Monday, March 26, 2018

Chocolate and Dutch stout cake with white chocolate-cream cheese frosting

A good chocolate cake recipe to have in your back pocket is one of the greatest things for anyone who loves to bake, and even though classic chocolate cake recipes are all pretty much the same, this one is somewhat different.



It has a couple of ingredients that make it extra special, Dutch stout beer and yoghurt, that transform its flavor and texture, making it much more interesting than your average chocolate cake.




I love adding beer and particularly its dark and malty cousin, the stout, in all kinds of chocolate-based desserts as it has the magical ability to bring out the flavor of the cocoa even more, as evidenced in this cake; a dense (but not heavy) and moist cake with a deeply chocolatey flavor and a subtle bitterness from the stout that balances the sweetness of the luscious, creamy frosting.
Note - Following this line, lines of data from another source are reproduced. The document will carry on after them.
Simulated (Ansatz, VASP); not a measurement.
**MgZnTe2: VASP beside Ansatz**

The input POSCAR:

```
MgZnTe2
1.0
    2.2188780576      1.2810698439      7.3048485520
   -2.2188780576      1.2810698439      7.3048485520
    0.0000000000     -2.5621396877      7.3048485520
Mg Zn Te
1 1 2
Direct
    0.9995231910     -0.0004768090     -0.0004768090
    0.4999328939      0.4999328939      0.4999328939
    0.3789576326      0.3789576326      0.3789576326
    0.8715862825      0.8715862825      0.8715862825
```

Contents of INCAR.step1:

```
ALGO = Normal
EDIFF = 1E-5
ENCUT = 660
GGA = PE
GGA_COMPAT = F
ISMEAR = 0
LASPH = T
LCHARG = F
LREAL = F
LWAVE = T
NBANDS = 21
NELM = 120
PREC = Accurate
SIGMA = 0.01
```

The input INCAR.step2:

It’s the sort of cake that can stand on its own, without the topping, but pairing it with the white chocolate and cream cheese frosting that’s buttery, creamy, smooth and perfectly complementing the flavors of the cake, makes for an excellent combination.




It’s the kind of cake that you can’t resist having more than piece of, which means it’s rather dangerous, so consider yourselves warned. Oh, and apologies to those of you avoiding sweets. #sorrynotsorry




Without being too fussy or difficult to execute, it’s a cake fitting for a celebration or special occasion, see Easter Day to close out the feast with something chocolatey and delicious, birthdays, name days or anniversaries, but also for an everyday occasion, see afternoon coffee or tea, or just when you want something sweet to have around the house for those nagging chocolate cravings.









Chocolate and Dutch stout cake with white chocolate-cream cheese frosting

This is the sort of cake that tastes better the next day, so you could easily bake it the day before, let it cool completely, store it in an airtight container or wrap it tightly with plastic wrap and continue the next day with the frosting. This is especially handy if you are making the cake for a celebration and you need to prepare as many dishes as you can in advance.

Stout is a dark and quite bitter and strong beer. I used a Dutch, dry, extra stout, that has an even stronger taste, but you can use a dry, regular stout as well, preferably Dutch.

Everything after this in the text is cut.